Antigua and Barbuda to Increase Passenger Head Tax
- The government of Antigua and Barbuda has approved a US$10 passenger head tax increase for travellers coming into and departing the country. A statement issued following the weekly Cabinet meeting noted that the new tax will now be US$50 as part of the government's ongoing efforts to ensure the sustainable financing of critical regional institutions that provide essential services to the country and the wider Eastern Caribbean.
- The additional revenue generated from the adjustment will be earmarked to assist in meeting the country's financial obligations to regional agencies, including the Eastern Caribbean Civil Aviation Authority (ECCAA) and the Eastern Caribbean Supreme Court (ECSC). 'These institutions play indispensable roles in maintaining aviation safety and oversight across the region and ensuring the effective administration of justice through the Eastern Caribbean judicial system,' the statement said.
- In approving the measure, Cabinet noted that Antigua and Barbuda continues to benefit significantly from the services provided by these institutions and must therefore contribute its fair share towards their operation and sustainability. That said, travel within the Caricom region will remain exempt from the increase in keeping with the government's commitment to promoting regional movement, strengthening economic and social ties among Caricom member states, and advancing the goals of Caribbean integration.

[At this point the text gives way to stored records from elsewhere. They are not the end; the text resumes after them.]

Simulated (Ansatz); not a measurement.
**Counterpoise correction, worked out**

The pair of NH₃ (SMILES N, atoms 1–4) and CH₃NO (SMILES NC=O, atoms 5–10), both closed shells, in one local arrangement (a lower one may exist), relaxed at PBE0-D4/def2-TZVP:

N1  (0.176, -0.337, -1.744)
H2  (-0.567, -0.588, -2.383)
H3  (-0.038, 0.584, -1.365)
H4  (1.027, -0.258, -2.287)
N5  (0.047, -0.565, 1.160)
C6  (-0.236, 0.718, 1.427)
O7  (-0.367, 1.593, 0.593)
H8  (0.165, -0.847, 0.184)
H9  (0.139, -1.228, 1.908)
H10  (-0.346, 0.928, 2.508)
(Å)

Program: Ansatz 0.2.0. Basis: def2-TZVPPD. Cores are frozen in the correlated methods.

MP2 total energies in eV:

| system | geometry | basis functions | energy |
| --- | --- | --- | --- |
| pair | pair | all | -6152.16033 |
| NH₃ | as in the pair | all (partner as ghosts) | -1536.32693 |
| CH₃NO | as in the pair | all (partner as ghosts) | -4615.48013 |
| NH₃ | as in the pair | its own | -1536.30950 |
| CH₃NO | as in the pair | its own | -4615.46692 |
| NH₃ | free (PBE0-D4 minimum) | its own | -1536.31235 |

- The increase in the passenger head tax aligns with the government's broader efforts to strengthen public finances and secure new revenue streams. Alongside the measure, the authorities are considering expanding the scope of the 10% windfall tax to all businesses earning annual profits of EC$1Mn or more to help fund tertiary education.
- These measures come as Antigua and Barbuda face ongoing fiscal pressures. In its May 2026 Article IV consultation, the International Monetary Fund (IMF) urged the government to address significant arrears to Paris Club creditors and domestic suppliers, noting that while public debt has declined and tax revenues have improved, resolving outstanding financial obligations remains critical to strengthening debt sustainability and expanding access to long-term financing.